The liquidity deficit of the banking system has widened in the last two months and is now estimated to be over ₹1 trillion. This has triggered demands that the Reserve Bank of India (RBI) should fix the current liquidity crisis. The argument is that the central bank is the lender of the last resort and, therefore, should leave no stone unturned in making money available in times of deficit.
Some of the demands were that RBI should provide funds to NBFCs through a dedicated window, buy more government bonds from the market to infuse money and even cut the cash reserve ratio.
But before we examine the solutions, here is a look at the problem first.
The leakage through cash, or in other words currency with the public, has grown 23% from a year ago. Another drain on the banking system’s liquidity is of credit growth far outstripping deposit growth. As of 9 November, credit had grown 14.9% from a year ago, while banks were able to mop up just 9.1% more deposits than they did a year ago. RBI’s own forex intervention has sucked out close to $18.7 billion (roughly ₹1.3 trillion) from the banking system between April and September.
Clearly, the stock of liquidity has ebbed and it is not at the neutral level envisaged by RBI. To that effect, the central bank needs to infuse funds into the banking system, which it has. RBI has infused ₹1.29 trillion into banks so far in the current fiscal year by buying government bonds from them. It has reiterated it would buy more, if needed.
By giving the option to borrow from its various repo tenders, RBI provides the necessary seat belt for banks for their daily manoeuvres on liquidity. It even gives long-tenure money through term repos. For durable liquidity, it takes sovereign bonds off the books of banks and gives them cash.
The current liquidity crisis is not just of stock, but also of flow. The blow to the sterling image of non-banking financial companies (NBFCs) has made them unworthy of credit in the eyes of banks. Capital markets are willing to lend, but the price of trust is steep here.
Thus, the flow of money from one agent to another has been blocked. At such times, the central bank can only prod the agents through incentives to restart the flow. It has done this by allowing banks to give partial credit enhancements to bond issuances of finance companies.

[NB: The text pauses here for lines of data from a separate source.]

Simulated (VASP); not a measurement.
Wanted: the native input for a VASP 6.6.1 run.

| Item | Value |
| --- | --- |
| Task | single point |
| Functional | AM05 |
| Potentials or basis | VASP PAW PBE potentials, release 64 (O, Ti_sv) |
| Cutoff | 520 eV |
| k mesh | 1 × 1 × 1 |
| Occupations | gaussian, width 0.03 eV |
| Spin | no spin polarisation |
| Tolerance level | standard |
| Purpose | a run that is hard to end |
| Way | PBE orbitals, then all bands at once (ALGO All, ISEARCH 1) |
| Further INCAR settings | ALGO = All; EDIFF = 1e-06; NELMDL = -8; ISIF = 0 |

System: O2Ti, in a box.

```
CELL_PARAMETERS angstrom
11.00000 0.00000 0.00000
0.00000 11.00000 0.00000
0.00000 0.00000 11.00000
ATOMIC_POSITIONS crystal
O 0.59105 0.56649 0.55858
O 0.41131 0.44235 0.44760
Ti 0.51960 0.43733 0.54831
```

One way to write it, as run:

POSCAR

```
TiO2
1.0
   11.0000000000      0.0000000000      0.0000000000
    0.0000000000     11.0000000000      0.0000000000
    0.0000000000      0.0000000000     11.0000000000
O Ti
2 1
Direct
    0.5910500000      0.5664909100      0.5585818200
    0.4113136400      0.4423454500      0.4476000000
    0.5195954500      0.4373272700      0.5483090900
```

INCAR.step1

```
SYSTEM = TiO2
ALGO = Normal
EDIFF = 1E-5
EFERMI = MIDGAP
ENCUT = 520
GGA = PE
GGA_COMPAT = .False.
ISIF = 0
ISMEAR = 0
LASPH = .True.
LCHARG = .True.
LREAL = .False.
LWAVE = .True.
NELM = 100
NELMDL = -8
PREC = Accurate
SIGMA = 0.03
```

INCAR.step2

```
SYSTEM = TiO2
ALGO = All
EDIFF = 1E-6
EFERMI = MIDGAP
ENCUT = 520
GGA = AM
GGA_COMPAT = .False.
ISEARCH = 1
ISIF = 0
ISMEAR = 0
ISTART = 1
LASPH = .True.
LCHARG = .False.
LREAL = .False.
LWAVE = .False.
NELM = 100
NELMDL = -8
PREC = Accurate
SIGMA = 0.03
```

While demands for doing more are not unusual, asking RBI to take on the credit risk of non-banks, by giving them a direct line to funds, would be akin to taking on the driver’s seat. Guaranteed money tends to manifest into slack risk assessments and it could be dangerous in this case. RBI is justified in allowing NBFCs to find their own feet in this liquidity crisis through discipline and consolidation.